BUSINESS

Mukesh Ambani's telecom thrust

By Haseeb Drabu and Arijit De
December 28, 2002 18:22 IST

Is Reliance Group Chairman Mukesh Ambani becoming a trace arrogant?

As the Reliance Group launches its most ambitious project ever, he is dismissive about the competition: not because of his strengths but because of their weaknesses.

He doesn't believe they are anywhere close to him and they aren't about to catch up.

If there is a trace of arrogance in all this, it is perhaps understandable. Mukesh has been setting up mega-projects -- each bigger than the other -- since he was 22.

He cut his project building skills at Patalganga and then moved on to Hazira. Then came the Jamnagar refinery, which was again bigger than the two before it.

This week it is Reliance Infocomm, the giant project that aims at turning the group into the 'Maruti of the telecom world.'

When the switch was turned on on Friday, telephone users in 400 cities had a new choice before them. The best part is that Reliance is playing the role of a price warrior.

Certainly, Reliance, under Mukesh, is being innovative as it makes its Big Bang entry into the telecom sector.

Take the distribution system that it is putting into place in 600 cities. The Dhirubhai Ambani Entrepreneurship Scheme aims to cut capital deployment and distribution cost.

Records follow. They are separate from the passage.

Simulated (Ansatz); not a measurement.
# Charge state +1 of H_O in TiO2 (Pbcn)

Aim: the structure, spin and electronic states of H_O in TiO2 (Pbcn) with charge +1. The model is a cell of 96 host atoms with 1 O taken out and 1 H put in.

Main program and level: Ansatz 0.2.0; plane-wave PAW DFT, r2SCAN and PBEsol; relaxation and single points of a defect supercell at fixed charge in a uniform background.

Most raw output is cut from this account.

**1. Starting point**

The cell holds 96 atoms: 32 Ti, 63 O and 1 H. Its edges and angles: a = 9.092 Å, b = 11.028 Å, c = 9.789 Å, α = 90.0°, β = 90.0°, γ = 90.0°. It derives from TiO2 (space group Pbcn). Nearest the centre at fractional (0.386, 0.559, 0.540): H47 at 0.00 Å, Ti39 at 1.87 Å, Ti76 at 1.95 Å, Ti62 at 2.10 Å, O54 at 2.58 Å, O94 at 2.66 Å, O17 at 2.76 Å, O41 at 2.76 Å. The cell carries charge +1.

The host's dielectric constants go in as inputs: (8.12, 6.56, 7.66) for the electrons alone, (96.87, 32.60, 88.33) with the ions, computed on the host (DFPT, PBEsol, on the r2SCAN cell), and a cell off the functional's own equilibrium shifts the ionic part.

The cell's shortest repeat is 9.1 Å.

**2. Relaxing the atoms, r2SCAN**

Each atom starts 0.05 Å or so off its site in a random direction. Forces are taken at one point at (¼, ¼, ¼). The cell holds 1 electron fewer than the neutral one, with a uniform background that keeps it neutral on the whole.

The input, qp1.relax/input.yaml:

Says Mukesh: "We decided to train young people under the DA Entrepreneurship programme and open the entire service sector portfolio to them." There is, of course, a catch for the young entrepreneurs: "He does not get paid if he does not get subscribers."

While every single idea and every new foray that Reliance has made till now is still being attributed to 'Papa' -- that phrase is used about 50 times in 100 minutes -- it is impossible for anyone who has tracked the growth of Reliance not to see the basic change: If the father used the regulatory system, the son is working the market system.

The new forays may be based on the 'ideas' of the founder chairman, they will be executed according to the new chairman's understanding of how the new market oriented regime works and what it demands.

This is the basic change in the group and everything else --from ethics to strategy to use of technology -- falls into place automatically.

Mukesh is  today not looking at the competition; he is focused on the consumer; and in the spirit of globalisation, while the consumer may at present be a domestic one, Mukesh's mind has moved ahead to look for and acquire the global consumer.

The corporate benchmarks have gone global too. Indeed, he is almost offended when he is compared to other Indian companies.

"As I see it, I am at the bottom of the global ladder, not at the top of the Indian ladder. I am a pigmy when compared to the global players."

The future course is pretty much charted out.

Increasingly, Reliance's earlier strategy of backward integration has run its course; now it is into diversification and conquering new markets.

Whatever gains had to be made from vertical integration have been extracted fully; now, in a global environment, it could be excess baggage.

Following the shift in paradigm, there is a radical change in the way business is being thought of. There is hardly any talk of 'market shares', or being 'number one' or 'two' in a particular line of business that was the guiding principle not so long ago. Explaining the new approach, Ambani says, "Now the fundamental framework of business is to take a share of the wallet of an individual. We think that both information and communication and energy are essentials for every individual living in today's world. That is what we are really pursuing!"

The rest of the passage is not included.